The guards walked me to a rotunda—the door slid closed behind us with a bang, muffling the cries from the pod behind us. Plexiglass stretched from the floor to the ceiling in every direction. I was a small fish in a very big aquarium. Then we kept going until we were at a small truck waiting to take me…where?

They put me in the back of the truck. There was no escape as the guards slid onto the bench beside me. A bay door opened, sunlight streamed in, and the truck sped off down a gravel road along the perimeter fences, lined with endless feet of rolled razor wire.

My imagination ran wild. As we rode down the gravel road I could only think I was being taken to some field to be beaten. I sat shaking, the rattle of my shackles giving away my fear. A guard looked over to me and asked, “Why did you do that?” A menacing question to my young mind. The kind that precedes some severe punishment. I said nothing. 

Prison was never what I expected back then. At 17 years old, I had heard stories and watched movies that set expectations of the horrors I would endure, but those expectations were off-base more often than not. The horrors I discovered proved much worse, much more damaging than the beating in some field that I feared shackled in the back of that truck.

I can still taste the relief when the truck arrived, not at some field, but at the infirmary where they proceeded to stitch my ankle. I can still feel the sense of approval I felt when my fellow prisoners cheered as they brought me back, shackled and cuffed, to a new cell in the pod. 

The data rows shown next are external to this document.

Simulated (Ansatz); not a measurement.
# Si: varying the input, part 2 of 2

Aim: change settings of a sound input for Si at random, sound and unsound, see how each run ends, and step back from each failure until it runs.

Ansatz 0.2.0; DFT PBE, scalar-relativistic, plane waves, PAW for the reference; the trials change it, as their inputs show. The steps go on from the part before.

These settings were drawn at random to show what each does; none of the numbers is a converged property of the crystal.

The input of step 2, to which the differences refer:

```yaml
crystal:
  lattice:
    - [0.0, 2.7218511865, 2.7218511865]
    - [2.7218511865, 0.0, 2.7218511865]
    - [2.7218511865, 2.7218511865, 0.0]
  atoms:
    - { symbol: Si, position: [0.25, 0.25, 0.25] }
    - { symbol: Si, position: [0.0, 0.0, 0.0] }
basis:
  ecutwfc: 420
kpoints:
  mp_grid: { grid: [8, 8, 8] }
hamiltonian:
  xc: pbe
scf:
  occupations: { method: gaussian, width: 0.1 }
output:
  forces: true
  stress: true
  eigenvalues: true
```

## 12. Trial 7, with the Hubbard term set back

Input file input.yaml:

Looking back now, I know that a beating would have been more merciful than the year of isolation that followed my return to the pod. Bruises heal easier than trauma and bones mend truer than one’s sense of self.

Ironically, 1997 saw a progressive step in Washington DOC. Up until this point minors who arrived at prison were simply forced to live with and adapt to life in the adult population. I was one of the first handful of kids placed in the new Youthful Offender Program (YOP). It was, in its own way, a baby step towards our current realization in the difference between youth and adult.

That difference, however, did not extend to solitary confinement. When I arrived in prison, it only took a few weeks before I was placed in Administrative Segregation (“Ad Seg”)—not for an infraction or violation of policy, but because my reputation from juvenile detention had preceded me. It was made clear on my arrival that guards didn’t want me there. They anticipated behavioral problems from me and I was told I would be on a short leash. I was led to a cold isolated cell in the same pod as adult men. 

As I sat in solitary, I struggled to understand my plight. When I received the paperwork I felt lost. The Department of Corrections (DOC) had determined that I should stay in solitary until I turned 18. Their claim was that I had been a bad influence on the other kids. I was confused. I couldn’t believe I would be in solitary for so long. I could not comprehend so much time in isolation.

In the history of Washington DOC, the year 1997 is notable. This was the start of the fabled “IMU riots.” My time in isolation fell in the middle of this episode. A most unfortunate induction into prison life for a child.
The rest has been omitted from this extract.